Israel’s economy: Reasons to be cheerful – and some for concern

Israel is undergoing a revolution in three major fields.

Shekel money bills (photo credit: REUTERS)
Shekel money bills
(photo credit: REUTERS)
A particularly cheerful slide show presentation labeled “Israel: Island of economic success” landed in my email inbox this week. Instead of the doom and gloom, existential threat, clouds on the horizon economic scenarios that we often hear, the presentation took a longterm perspective on Israel’s economy and laid out the reasons why Israel’s prospects are looking a whole lot better than Europe’s and that of most member countries of the OECD.
I spoke to Adam Reuter, CEO of risk management firm Financial Immunities who co-authored the presentation along with Noga Kainan, president of the Israeli CFO forum, to see what he was so optimistic about. After all, Israel’s growth rates over the past couple of years haven’t exactly been soaring, the cost of living and housing prices remain exorbitantly high and median salaries are low.
It transpires that everything is relative.
Reuter stresses that the presentation relates to long-term trends and contrasts Israel’s prospects with those of the OECD for which he has an exceptionally bleak forecast.
After outlining Israel’s economic achievements of the past 20 years, its GDP growth, its foreign reserves, shrinking debt to GDP ratio, declining unemployment rate, increase in labor force participation, Reuter goes on to state its advantages looking forward.
First up is Israel’s “enormous demographic advantage.” The OECD member states have an average median age of 42 while Israel’s median age is 31, the lowest by far of the organization’s 34 member states. In the crucial 20-34 age group the OECD is set for a “dramatic” 14 percent drop, Reuter notes, while Israel is headed for a 28% gain. He dismisses the counter-claim that the Israel of the future will be dominated by its two poor sectors, Arabs and ultra-Orthodox, pointing to declining birth rates among those demographics – alongside rising secular birthrates and a steady stream of immigration – and to their increased participation in the workforce and desire for education.
“It isn’t necessarily going to be great here, but things will be bad in the OECD,” says Reuter. “Everything is relative, growth is relative, unemployment is relative, everything is relative.”
Other areas where Israel has an edge, says Reuter, are its technological advantage – Israel is among the only eight countries that launch satellites into space; Israel is the world leader in R&D employees per capita and first in business expenditure on R&D, first in cyber security and second in scientific research to name a few. Then comes Israel’s global edge – its export oriented focus; generations of immigrants from around the world with their knowledge of cultures and languages and global networks of connections.
Fourth in Reuter’s list of advantages in Israel’s entrepreneurial edge – number one in the world for entrepreneurship according to the 2014 IMD Competitiveness Yearbook.

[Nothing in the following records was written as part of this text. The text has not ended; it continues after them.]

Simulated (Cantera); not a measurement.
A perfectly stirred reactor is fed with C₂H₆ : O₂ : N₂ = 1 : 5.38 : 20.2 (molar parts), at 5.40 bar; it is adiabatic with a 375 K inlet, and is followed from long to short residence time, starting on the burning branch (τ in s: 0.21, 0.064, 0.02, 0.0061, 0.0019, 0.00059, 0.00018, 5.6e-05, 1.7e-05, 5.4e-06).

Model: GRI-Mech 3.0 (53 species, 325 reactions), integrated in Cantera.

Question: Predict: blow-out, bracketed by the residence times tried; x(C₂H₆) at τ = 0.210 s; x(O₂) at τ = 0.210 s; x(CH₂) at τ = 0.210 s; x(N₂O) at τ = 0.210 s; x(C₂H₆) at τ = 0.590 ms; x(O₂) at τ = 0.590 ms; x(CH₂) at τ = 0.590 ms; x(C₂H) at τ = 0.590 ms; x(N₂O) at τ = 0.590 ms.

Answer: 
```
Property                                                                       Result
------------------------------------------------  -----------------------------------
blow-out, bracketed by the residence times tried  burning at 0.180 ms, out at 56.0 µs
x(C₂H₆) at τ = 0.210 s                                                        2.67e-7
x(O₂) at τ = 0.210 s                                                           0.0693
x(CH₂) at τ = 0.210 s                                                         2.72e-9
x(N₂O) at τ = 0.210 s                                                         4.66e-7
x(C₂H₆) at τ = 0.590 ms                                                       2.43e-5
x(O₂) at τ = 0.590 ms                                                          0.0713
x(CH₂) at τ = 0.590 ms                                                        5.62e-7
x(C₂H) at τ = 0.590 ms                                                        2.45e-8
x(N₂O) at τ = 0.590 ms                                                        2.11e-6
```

Israel is also undergoing a revolution in three major fields, says Reuter: Water, where it has “beaten the desert” and now has a surplus; energy, where Israel is set to achieve independence and to become an exporter – “say whatever you like about the gas framework but at the end of the day we have discovered enormous amounts of gas and that’s an economic miracle... we are on the verge of energy independence and that’s incredible,” and transportation, where massive investment is bringing the periphery closer to the center.
Another positive, says Reuter, is that while the world is experiencing a net loss of jobs due to automation, Israel’s hi-tech industry is creating new professions and new jobs.
When I try to dampen his enthusiasm and put to him that Israel’s growth has been slowing, Reuter returns to relativity.
“Growth isn’t low,” he protests. Those saying growth is low are living in the pre-2008 era. We live in a different world to before the financial crisis. If you look at the aggregate growth of the European countries over the past seven years they have barely grown and the same goes for Japan. In the US growth has been moderate. In today’s world, if Israel grows by around 2.5% per annum we are doing OK.”
“Look it’s not that everything is pink, I’m not a deluded optimist,” says Reuter. “There are several cardinal problems that need to be taken care of.”
At the top of that list comes the high cost of housing, which, he says, has reached the proportions of a bubble.
“If anyone thought the real estate market was like the communications market where you could cut the price of calls they got it wrong,” he says, “there is a need for a serious root canal to deal with structural problems, but i think the general direction is positive...
I think in the end prices will come down, but it will take a long time.”
Secondly, Reuter says that defense expenditure is still too high, but can be reduced gradually as the strategic threats facing Israel have been reduced. A former intelligence officer, he says: “As a result of the Arab Spring, there is no longer a Syria, Libya or Iraq. Most of our strategic enemies no longer exist so the threats become tactical. With all due respect to ISIS it is a tactical threat not a strategic threat. There is a huge difference in the expenditure the IDF needs to prepare for tactical threats as opposed to strategic threats so I believe that we will be able to reduce our expenditure.”
Thirdly, Reuter points to the median wage which he says is too low, but gives credit to Finance Minister Moshe Kahlon, saying he has been moving in the right direction on that front. Again he finds cause for optimism, saying that increased tax collection as a result of the clamp down on tax evasion, aggressive tax planning and undeclared overseas assets will make it possible to reduce direct taxation.
“Taxes in Israel are more or less average for the OECD,” says Reuter, “but why shouldn’t we have taxes that are less than the average and thus increase people’s net salaries? So what is the bottom line? “What we are trying to present,” says Reuter, “is that in relation to where the world is going our situation is OK. It won’t be wonderful here, but it will be worse elsewhere.”